Tuesday 28 January 2014

Wake-up call over liability insurance

TIM HUNTER

A Supreme Court ruling issued just before Christmas is a wake-up call for businesses with liability insurance, say lawyers.

The ruling had the final say on a long-running issue involving how much directors and officers, or "D and O", insurance cover was available to meet claims against directors of collapsed companies Bridgecorp and Feltex.

Directors had argued that part of the insurance cover, which had a maximum payout limit, was available to pay for the legal costs of their defences against liability claims.

Any successful claim would therefore be paid out of whatever was left from the insurance pot after funding those costs.

On December 23 the Supreme Court decided otherwise. The legal argument related to the Law Reform Act of 1936, which imposed a statutory charge over insurance money indemnifying the insured for damages or compensation payable to third party claimants.

The Supreme Court said the charge meant all the money from the policy was reserved for paying the third party claim, so defence costs would be met only if there was any money left over.

In the Bridgecorp and Feltex cases the amount being claimed by third parties vastly exceeds the policy limits (Bridgecorp directors were covered by a $20m "D and O" policy but faced claims of more than $340m), so the directors affected can no longer rely on the insurance to cover their defence, although the court left open the question of whether insurers could refuse to pay defence costs where there was a risk a successful claim would breach policy limits.

A spokesman for insurer QBE, which provided the Bridgecorp policy, declined to comment on whether it would fund the defence, citing continuing legal proceedings.

Law firm Chapman Tripp, which was on the losing side in the Supreme Court, having represented insurer AIG in the Feltex case, has advised businesses to review their insurance policies in light of the judgment. In a note published on Monday the firm said businesses should not assume the ruling affected only directors and officers liability insurance.

"It also affects professional indemnity policies (covering professional negligence), prospectus liability, employers' liability, statutory liability and general or public liability, and may extend to prevent advancement of defence costs in any prosecutions which could result in a reparations award for the victim (eg for a workplace accident)."

The ruling should particularly concern firms with low insurance limits and those with tiered insurance arrangements - "if the first layer is relatively low, a serious claim could lock up defence costs, forcing the insured to go cap-in-hand to excess layers, which may or may not respond". The firm advised businesses to consult their brokers or insurance company and check that their insurance would provide the required cover.



 

Murray Tingey of law firm Bell Gully, who successfully represented Bridgecorp's receivers in the case, said many businesses had already reviewed their policies after the High Court ruled on the case in 2011, but there was a straightforward solution available for those yet to do so.

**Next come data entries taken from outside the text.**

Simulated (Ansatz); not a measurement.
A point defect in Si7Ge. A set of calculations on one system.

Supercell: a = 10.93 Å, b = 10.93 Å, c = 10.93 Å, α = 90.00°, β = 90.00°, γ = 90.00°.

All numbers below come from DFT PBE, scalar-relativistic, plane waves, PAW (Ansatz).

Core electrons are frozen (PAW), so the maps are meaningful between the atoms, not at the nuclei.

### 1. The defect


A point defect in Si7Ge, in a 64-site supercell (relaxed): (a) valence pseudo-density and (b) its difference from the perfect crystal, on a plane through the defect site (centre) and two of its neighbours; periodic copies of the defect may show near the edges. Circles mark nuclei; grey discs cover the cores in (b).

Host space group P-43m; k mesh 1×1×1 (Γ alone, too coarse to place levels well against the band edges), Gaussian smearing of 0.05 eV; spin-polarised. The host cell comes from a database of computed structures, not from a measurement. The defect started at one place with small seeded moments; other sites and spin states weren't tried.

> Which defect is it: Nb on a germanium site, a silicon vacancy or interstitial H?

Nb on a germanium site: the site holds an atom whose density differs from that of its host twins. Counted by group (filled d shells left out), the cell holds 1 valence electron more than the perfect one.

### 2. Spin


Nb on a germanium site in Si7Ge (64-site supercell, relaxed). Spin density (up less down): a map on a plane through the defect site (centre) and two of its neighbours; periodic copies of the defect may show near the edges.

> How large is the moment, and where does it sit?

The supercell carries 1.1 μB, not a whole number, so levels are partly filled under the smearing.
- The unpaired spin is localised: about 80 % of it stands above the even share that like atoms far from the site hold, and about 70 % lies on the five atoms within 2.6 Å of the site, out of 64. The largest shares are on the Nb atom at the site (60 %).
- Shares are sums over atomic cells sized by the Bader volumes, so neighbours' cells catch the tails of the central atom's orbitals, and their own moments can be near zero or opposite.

"A lot of insurers and insureds changed their policies back then," he said. Generally they've entered into two policies or had two sums available. So before you'd have an amount that would cover both, but to avoid this issue, if you have, say, a $20m policy you might have a separate $5m policy covering defence costs, which means if there was a charge against the $20m on the policy, you can still draw on the defence costs because that money can never go to the claimant."

While the issue would not be a concern if a policy limit was large enough to cover both the claim and the defence costs, the key detail businesses should check is whether their policy was a single sum covering both risks, or had separate cover for defence costs.

Insurers did not like the ruling because it placed them in an awkward financial position, said Tingey.

"On the Bridgecorp case the insurers may have to pay the claim, but now they have to face a decision on whether to fund the directors' defence, because the directors can't afford it," he said.

"If you're a defendant to a claim normally you've got to choose whether to spend money defending your case. If you've got a good defence, you'd choose to spend money. If the claim is strong and you think you're going to lose, you may not think it's worth spending money defending and you'll settle it."

The Supreme Court's ruling said: "[A]llowing defence costs to diminish the sum available to third parties is tantamount to requiring third party claimants to fund an unsuccessful defence, which would normally not occur under ordinary court cost rules."